Carefully Pulling Apart Two Claims About the Hot Hand

Claim one: The idea of a "hot hand" is useless for predicting basketball players' next shot. There is no point in feeding the ball to a player who is "hot," because the fact he is "hot" (if that really has any meaning) has no predictive value as to how his next shot will fair.

Tversky et al. have won here! I acknowledge this is true, as I have every time I have written on the topic.

Claim two: The notion that players are sometimes "in the zone" is merely a statistical illusion. If you are a player and think you are "hot," you are merely being deluded by your faulty understanding of statistics. As opposed to claim one, people making claim two want to deny that the subjective experience of being "on" has any validity at all. This claim is definitely floating around out there.

I post this as Steve Landsburg writes me:

"Here's a much simpler model [than yours, Callahan]:

"Half the time, players have a 'hot hand' and have a 100% chance of making their shots.  The other half, they don't have a hot hand and have a 0% chance of making their shots.  A hot hand lasts for exactly one shot; for the next shot, the player might or might not get dealt a new hot hand.

"This does exactly as good a job of contradicting Tversky as your model does.

"You might object that a hot hand that lasts for just one shot is not a hot hand."

No, I would absolutely not so object! The feeling of being "on" could definitely last just one shot! And that would not make it invalid at all. Let's carefully pull apart these two claims: I agree, I agree, I agree, that Tversky et al. have shown that the notion of a "hot hand" has no predictive value. But many, many people have gone beyond this valid finding, and claimed, "The notion that you are 'in the zone' as a shooter is an illusion." That further claim is not justified by Tversky et al., I say.

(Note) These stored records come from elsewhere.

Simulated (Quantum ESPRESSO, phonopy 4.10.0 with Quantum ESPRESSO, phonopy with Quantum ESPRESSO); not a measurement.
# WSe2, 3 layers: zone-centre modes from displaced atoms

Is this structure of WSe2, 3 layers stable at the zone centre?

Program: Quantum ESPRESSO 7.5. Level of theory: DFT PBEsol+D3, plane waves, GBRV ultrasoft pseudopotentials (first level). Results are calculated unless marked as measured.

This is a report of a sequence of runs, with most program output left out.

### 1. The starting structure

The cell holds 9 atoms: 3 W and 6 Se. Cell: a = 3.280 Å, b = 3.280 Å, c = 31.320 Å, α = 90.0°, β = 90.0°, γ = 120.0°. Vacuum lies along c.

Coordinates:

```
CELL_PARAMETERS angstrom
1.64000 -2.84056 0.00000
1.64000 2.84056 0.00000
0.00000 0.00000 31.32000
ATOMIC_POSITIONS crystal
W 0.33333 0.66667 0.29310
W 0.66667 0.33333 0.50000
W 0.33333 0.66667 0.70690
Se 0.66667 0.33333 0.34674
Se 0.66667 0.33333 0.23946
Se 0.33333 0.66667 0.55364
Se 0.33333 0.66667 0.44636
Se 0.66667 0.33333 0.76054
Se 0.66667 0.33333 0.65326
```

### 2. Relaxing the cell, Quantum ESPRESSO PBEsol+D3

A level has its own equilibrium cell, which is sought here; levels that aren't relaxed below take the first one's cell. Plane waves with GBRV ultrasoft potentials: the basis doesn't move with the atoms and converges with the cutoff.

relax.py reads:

And let us note, once again, that Kahneman quite explicitly accepts the psychological literature contending that individuals can have a period where they are "in the flow," and that their performance will be superior during such a period. Would Kahneman think that the proposition that Marvin Gaye was "in the flow" when he wrote and recorded the album What's Going On? (as Gaye himself contended he was) is disproven if his next album was not so good?

UPDATE: And note, the possibility of a hot hand that lasted only one shot was explicit in my model: there was, in fact, a 50% chance that Smith's hot hand would only last one shot!